[1] "Llyfr" means book (compare French livre, Latin liber). Perhaps I can partially indicate the impression which the word makes upon an English ear when pronounced in Welsh, thus: consider it composed of two syllables, Lly and fr; for the first syllable reproduce the sound of yie in the English word yield with a strongly lisped or aspirated l before it, and mingled with it, as lhyie, for the second, give the sound of vre in the French word livre; making lhyie-vre, accent on the first syllable.
[2] Red. Pronounced Koch, with the ch very guttural as in the Scotch loch or the German ach, and the o long.
[3] Hergest has the g hard, as in English begin.

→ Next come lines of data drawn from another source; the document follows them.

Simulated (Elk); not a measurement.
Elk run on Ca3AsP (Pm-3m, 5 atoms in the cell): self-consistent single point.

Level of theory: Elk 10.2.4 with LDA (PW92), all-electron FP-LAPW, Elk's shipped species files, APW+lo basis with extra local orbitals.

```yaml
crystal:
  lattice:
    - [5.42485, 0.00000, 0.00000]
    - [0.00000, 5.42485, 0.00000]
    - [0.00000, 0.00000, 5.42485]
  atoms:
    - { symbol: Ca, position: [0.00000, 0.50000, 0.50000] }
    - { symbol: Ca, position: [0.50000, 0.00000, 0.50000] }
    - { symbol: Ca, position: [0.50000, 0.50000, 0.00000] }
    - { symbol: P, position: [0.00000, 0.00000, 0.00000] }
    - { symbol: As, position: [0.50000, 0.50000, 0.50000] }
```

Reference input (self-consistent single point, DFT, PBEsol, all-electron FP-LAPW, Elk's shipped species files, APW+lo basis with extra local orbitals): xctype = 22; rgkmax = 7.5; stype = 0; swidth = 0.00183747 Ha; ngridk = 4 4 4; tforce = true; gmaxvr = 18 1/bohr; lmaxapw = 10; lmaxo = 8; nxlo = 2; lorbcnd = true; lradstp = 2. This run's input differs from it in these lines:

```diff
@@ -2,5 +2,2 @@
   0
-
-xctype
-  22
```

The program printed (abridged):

[4] Pronounced with accent on o, which is long and somewhat drawled; the a, as in man; the i's short; and the g hard, as in give; about Mab-bin-o´-gi-on. "Mabinogion" is the plural form: the singular is "Mabinogi."
[5] This "Owain" is Owen, and his father "Urien" is the "King Uriens of Gore" (Gore is probably Gower, in Glamorganshire, Wales), familiar to all the young readers of "The Boy's King Arthur."
[6] This is "Sir Kay the seneschal," who nicknames Beaumains, and figures everywhere in Malory's King Arthur as a cheerful but somewhat hasty-witted knight.
[7] The last rite of the church to a dying person.
[8] This Gwalchmai—a name which in Old British means Hawk of Battle—is our old friend "Sir Gawaine" of The Boy's King Arthur. The French romancers appear to have transformed his name from the old legendary "Gwalchmai" to "Gawaine." He was noted in Welsh poetry as one of the three golden-tongued knights of Arthur's court whose persuasions none could resist; and this may account for the strange subjection of Arthur to his influence in leading the king, against the king's will and desire, to war upon Sir Launcelot during those last days described in Sir Thomas Malory's book.
[9] This strange army of ravens figures in a tale given presently—"The Dream of Rhonabay."